When he landed a big 30-unit project, Ejesiak had a new idea for how to sell the building.
“How do I one-up everybody? I thought, using a drone was a way to do that,” he says.
He purchased a small drone to take aerial photographs of the property and the neighbourhood, which he used for marketing materials. After a friend heard about it, she asked him to use the drone again to take photos of her leaking roof.
“That was my first paid gig; I think she paid me 70 dollars,” Ejesiak says with a laugh.
But the introduction into the drone business piqued his interest. Ejesiak then spent three months putting together a business case for a drone company in the North. Drones are the way of the future, he believes.
“I think it’s only a matter of time before we’re doing everything with drones—from deliveries to looking at the Northwest Passages to doing ice surveys.”
He established Arctic UAV in 2016.
The beginning of Arctic UAV
Initially, Ejesiak lost money on equipment that did not work. Drones were expensive and often malfunctioned in the cold.
But in 2017, Arctic UAV landed a two-year project with Transport Canada to test-fly drones under Arctic conditions. They rented an American system from the University of Alaska called the SeaHunter and flew half a dozen missions over a hundred nautical miles, flying above 3800 m (12,500 ft) in Class B airspace.
“Our revenues grew twentyfold from one year to the next, and it just gave our guys loads of experience to work on a national project,” says Ejesiak.
However, the project was based in Alma, Quebec. After it wrapped up in 2020, Ejesiak and his pilots decided to return to Nunavut. They felt confident that they could manage the technology on their own.
The focus of the Transport Canada project had been patrolling the Arctic. Ejesiak realised they had to find their own niche for Arctic UAV to stand alone as a company.
Over the last two years, he shifted the focus of the company to producing images and maps.
“We’re capturing videos and stills and recreating maps, so we need to find derivative products from there.”
Drone versus satellite
The customers of Arctic UAV’s maps include mining companies and local governments.
One of its recent clients is the Inuit hamlet Kinngait, formerly known as Cape Dorset. Arctic UAV mapped 25 square kilometers within the community limits. The map will be used for community planning, making drainage studies and developing a small craft harbour.
“That would take two weeks by traditional surveying methods using rod and stick. But for our guys it takes two or three days to make a map,” says Ejesiak.
“The way I like to view it is that we’re Google on steroids, just because the quality is much better.”
Compared to satellite imaging, the spatial resolution from drone photography is higher. Spatial resolution refers to the size of a single pixel on the ground. If a map has a spatial resolution of 60 m per pixel, it means that each little “dot” (pixel) shows a 60 m by 60 m area on the ground—the quality of NASA’s satellite data back in the eighties.
Today, a top-quality, high-resolution satellite image can focus down to 50 cm per pixel. But Arctic UAV’s drone-made maps can take it even further, showing 1.5 cm per pixel.

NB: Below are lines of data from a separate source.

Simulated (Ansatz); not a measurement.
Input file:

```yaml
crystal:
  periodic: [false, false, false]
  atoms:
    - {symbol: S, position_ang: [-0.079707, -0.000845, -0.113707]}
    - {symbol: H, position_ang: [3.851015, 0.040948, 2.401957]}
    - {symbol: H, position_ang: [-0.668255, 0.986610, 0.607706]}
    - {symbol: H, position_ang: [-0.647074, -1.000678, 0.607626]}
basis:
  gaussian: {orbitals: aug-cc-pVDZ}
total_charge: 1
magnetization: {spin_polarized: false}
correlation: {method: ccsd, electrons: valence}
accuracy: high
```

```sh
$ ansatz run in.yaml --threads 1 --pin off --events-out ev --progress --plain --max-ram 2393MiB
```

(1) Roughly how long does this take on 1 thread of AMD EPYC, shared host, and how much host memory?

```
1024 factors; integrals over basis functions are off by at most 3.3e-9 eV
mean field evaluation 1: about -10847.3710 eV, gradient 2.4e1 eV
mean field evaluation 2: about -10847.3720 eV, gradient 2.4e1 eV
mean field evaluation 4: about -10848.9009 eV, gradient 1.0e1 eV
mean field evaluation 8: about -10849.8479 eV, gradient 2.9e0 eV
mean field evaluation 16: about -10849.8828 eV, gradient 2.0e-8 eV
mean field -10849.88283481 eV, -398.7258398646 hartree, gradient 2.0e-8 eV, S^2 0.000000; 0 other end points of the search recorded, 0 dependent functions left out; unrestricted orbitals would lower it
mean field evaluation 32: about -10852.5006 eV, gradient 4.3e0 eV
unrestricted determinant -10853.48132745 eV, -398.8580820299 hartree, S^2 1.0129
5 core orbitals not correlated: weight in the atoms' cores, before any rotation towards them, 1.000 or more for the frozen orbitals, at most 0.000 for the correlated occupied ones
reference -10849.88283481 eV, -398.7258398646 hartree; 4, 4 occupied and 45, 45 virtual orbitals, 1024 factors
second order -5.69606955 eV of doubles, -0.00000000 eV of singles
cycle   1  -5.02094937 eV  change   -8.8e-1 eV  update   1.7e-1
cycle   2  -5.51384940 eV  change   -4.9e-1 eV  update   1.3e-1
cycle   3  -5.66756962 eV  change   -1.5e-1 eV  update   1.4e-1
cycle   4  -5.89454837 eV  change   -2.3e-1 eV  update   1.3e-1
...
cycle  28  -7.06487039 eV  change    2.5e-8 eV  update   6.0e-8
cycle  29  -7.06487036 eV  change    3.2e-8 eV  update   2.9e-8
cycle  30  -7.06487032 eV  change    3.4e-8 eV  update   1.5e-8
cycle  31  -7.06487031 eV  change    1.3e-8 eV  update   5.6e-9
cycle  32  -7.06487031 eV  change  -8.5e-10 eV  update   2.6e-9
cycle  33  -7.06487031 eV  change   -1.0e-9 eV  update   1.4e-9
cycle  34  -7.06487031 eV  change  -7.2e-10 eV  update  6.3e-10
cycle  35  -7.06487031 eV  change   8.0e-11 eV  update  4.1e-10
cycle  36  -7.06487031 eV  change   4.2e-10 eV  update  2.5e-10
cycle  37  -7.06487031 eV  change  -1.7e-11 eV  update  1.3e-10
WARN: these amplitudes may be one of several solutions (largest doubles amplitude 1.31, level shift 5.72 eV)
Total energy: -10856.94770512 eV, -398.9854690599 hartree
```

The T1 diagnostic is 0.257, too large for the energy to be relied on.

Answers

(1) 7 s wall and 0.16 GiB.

“That’s easily 15, 20 times better in resolution. If people are camping outside, you can see what they’re having for breakfast,” Ejesiak says.
For scientists and archeologists searching for small details like geographical features and old graveyards, this kind of high-resolution drone map is more useful than satellite images. The fine detail is also more useful for inspecting infrastructure.
Braving the elements
Arctic UAV specialises in mapping large, rugged areas that are difficult to access by means other than air.
Flying drones in the Arctic is no easy task. Severe weather conditions like high winds, ice, freezing temperatures are just the beginning of the logistical nightmare. Access to the site itself could be difficult—Ejesiak and his team often travel by helicopter or boat to get to the point where they could deploy the drones.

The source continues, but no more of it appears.